A lack of proportion

A jokey blog post of mine on Friday about a dog with two noses, questioning whether it counted as “intelligent design” resulted in the furious response “Are you planning to purge the Lib Dems of Christians?

This rather extreme reaction is remarkably common. An article posted on the Guardian’s Comment is Free website yesterday by one Gordon Lynch makes some unflattering comparisons between Richard Dawkins and a TV evangelist on the rather tenuous grounds that he uses the medium of TV to promote his agenda. I’m not convinced his argument holds up to much scrutiny. Dawkins is promoting ideas; other than encouraging them to buy his book, he isn’t seeking to get his supporters to donate money or tithe themselves. He isn’t claiming any methaphysical authority, or suggesting that people who fail to heed his words are condemned to hell, literally or metaphorically.

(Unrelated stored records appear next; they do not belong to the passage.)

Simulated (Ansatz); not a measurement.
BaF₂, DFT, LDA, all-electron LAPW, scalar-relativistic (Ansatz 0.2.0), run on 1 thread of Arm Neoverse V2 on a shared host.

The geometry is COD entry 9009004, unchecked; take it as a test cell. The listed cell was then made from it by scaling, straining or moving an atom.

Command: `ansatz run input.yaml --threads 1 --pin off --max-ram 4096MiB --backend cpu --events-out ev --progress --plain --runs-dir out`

As I’ve said before, I (still) haven’t got round to reading Dawkins’ latest book. In his previous books however, he has an unfortunate tendency to set up straw men and easy targets. I’m sceptical of the merits of condemning “religion” rather than looking at the power and potential abuse of ideas more generally (on which point I will lament the passing away of Norman Cohn this week, and point you to an interesting article by Peter Thompson). But his knack of inspiring the most ridiculous venom against him is quite remarkable. You may recall my response to an article by Stuart Jeffries a few months ago in which he and his interviewees explicitly drew parallels between Islamist terrorists and support for secularism as if they were morally equivalent. We were expected to swallow the idea that militant secularism, which at its most extreme means calling for things like burkhas being banned from public places, was equivalent to flying a passenger liner into a skyscraper. Gordon Lynch, similarly, wonders aloud about a “future conflict between militant atheists and religious conservatives.” The unnamed horrors that these militant atheists might commit are of course unspecified, but Lynch goes on to warn that “the rise of the atheist movement he symbolises could do more than the alternative spiritualities he disparages to threaten the fragile cohesion of our societies.” In short, we mustn’t yearn for rationalism as it might lead to irrationalism.

It’s a serious charge that surely needs to be backed up by evidence, but of course it is just a thought that is left hanging at the end of an article. Of course, you could write that about anything and anyone. While, particularly coming from an academic, it has the veneer of serious intellectual inquiry and impartiality, it is a smear pure and simple. Every time I read a silly article like this, replete with vague, unspecified innuendo about the possible consequences of what might happen if atheism becomes too popular, I become more convinced than ever that Dawkins and co must be onto something. The apologists for religion protest too much.

6 comments

  1. A jokey blog post of mine on Friday about a dog with two noses, questioning whether it counted as “intelligent design” resulted in the furious response “Are you planning to purge the Lib Dems of Christians?”

    Hmm. It’s not a bad idea though, is it? 🙂

  2. It depends on the Christian. You can have liberal Christians and illiberal atheists. I’d rather have the former, and ‘purge’ the latter.

  3. Ha Ha, I love it when you swipe at me! Now tell me whether I was hearing things right, because I was nodding off a bit last night when I thought I heard you say you did a Theology degree. Was that right? And if so, what the HELL was that all about?

    And what class did you get?

  4. I didn’t have a swipe at you, I just said Railway Rivals was obscure. As for the Theology degree, I was in a strange place at the time. I found it interesting (well, the comparative religion bit – the theology stuff I just found frustrating), but it is to blame for turning me from an agnostic to an atheist. My dissertation was about Richard Dawkins.

  5. I didn’t have a swipe at you, I just said Railway Rivals was obscure.

    No dummy. Illiberal atheists. That’s me, right? No? Damn. I was so looking forward to being purged. 🙂

  6. Hand on heart Laurence, I wasn’t attacking you there, just setting out a general principle. When I take swipes at you, trust me, they come replete with big neon signs. I don’t do subtle.